Stories Set To Music: 1/11/2018
The original version of this story appeared around 2018-2019 and began with this quote from a Blood Orange song, “I can be the only one / but do you even want me to …”; the point was to highlight the highs and lows of romantic love as well as the perils of infatuation with material objects or possessions. It was really first written as meditation or a note emerging from the inspiration of music. As I am re-writing this from the original handwritten copy, it may not appear exactly the same as the earlier versions.
Even when people can no longer afford anything, somehow they can still afford to Love. There is no denying that like all aspects of living or existence, Love can be excruciating and if unhindered, can also bear the most terrorizing effects. People who for some reason feel unloved, under-appreciated, or whose presence and existence are denied can react very horribly. In other words, some of the worst interpersonal, social, and humanitarian disasters can all be traced to a deficiency in love. Think of the pervasive generalization that states that “hurt people, hurt people”. It has become a generic stereotype precisely because it is so widespread.
South Africa has seen the deaths of many young artists lately, this has prompted the public, media, and other institutions to engage in really robust discussions around the subjects of Depression and related causes. This is a very healthy conversation and allows so many possibilities for gaining understanding and identifying solutions. The conversation also gives people an opportunity to emerge from their private dark spaces, to see themselves not just as burdens or abnormal, as we all realize that the challenges we face are quite similar or shared.
Lack of love does not always manifest as depression. There are various other internal and social pressures that are drivers of the early deaths of artists and indeed other lesser-known people. This specter of death is a sign of a break from cosmic law or harmonious social cohesiveness. Music is about harmony and requires the kind of attention that is akin to loving. Storytelling and the patience it requires of both actors ( the teller and the listener) can help our society to function more harmoniously. When various members of a society can devote themselves to Listening, really listening to each other, so much can be achieved. Qualities and virtues gained from listening can enrich our lives so much more than the avoidance of emotion and social responsibilities that we have become so used to. Sometimes we avoid hearing others as a way to avoid caring or responding, as that may require us to stop and consider doing something outside of our plans or set course.

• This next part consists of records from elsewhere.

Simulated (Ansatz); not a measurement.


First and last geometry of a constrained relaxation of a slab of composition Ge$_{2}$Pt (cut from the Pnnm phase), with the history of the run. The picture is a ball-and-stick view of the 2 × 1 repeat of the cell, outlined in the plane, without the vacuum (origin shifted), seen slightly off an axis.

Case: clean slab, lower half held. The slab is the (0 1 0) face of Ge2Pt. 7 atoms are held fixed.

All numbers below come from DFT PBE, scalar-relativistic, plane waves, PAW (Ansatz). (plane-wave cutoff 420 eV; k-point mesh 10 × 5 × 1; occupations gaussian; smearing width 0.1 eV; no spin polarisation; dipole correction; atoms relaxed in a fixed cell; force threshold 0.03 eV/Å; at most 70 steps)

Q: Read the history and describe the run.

How does Listening enhance wellbeing?
Well, well-being begins within oneself, primarily. The prime being, and one that seeks to be Known and Understood, is the Self. When we can listen to ourselves well enough, we can better find the best qualities in hearing, listening, and intimately engaging with others.
Sometimes these things do not happen naturally, we often struggle to accept each other’s idiosyncrasies, and each other’s behaviors, and it requires Love, whose main attribute is Understanding and Acceptance – to really listen and hear another. Sometimes it just takes more time.
As one of the attributes of Love is good attention, one has to know intuitively how to measure what is enough attention and what is insufficient, what is excessive, and what is simply not attention at all.
In this regard, I have been observing the behavior of my three children. My Triplet boys could not be more different from each other. They may display a lot of common traits, but what makes them so beautifully unique is the consistency of their individuality. Each requires the specific attention of their parents, albeit in a different way. Mvulandlela, the firstborn, is boundlessly energetic and yet so very sensitive to noises, music, smells, and other stimuli. Sometimes the Helpers assume that he is cowardly, excitable, or timid, yet I see it as their failure to pay more careful attention …So I have made it my duty to ensure that he gets the kind of attention and discipline that is positively stimulating and conducive to his natural progression.
While I have told the Helpers/Child-minders that each of the boys should be treated with adequate care and special attention, the onus to lead our children up an intelligent and harmonious path is up to us and of course also themselves as beings. I will write about the other two boys later, they each would require a dedicated essay for your special attention.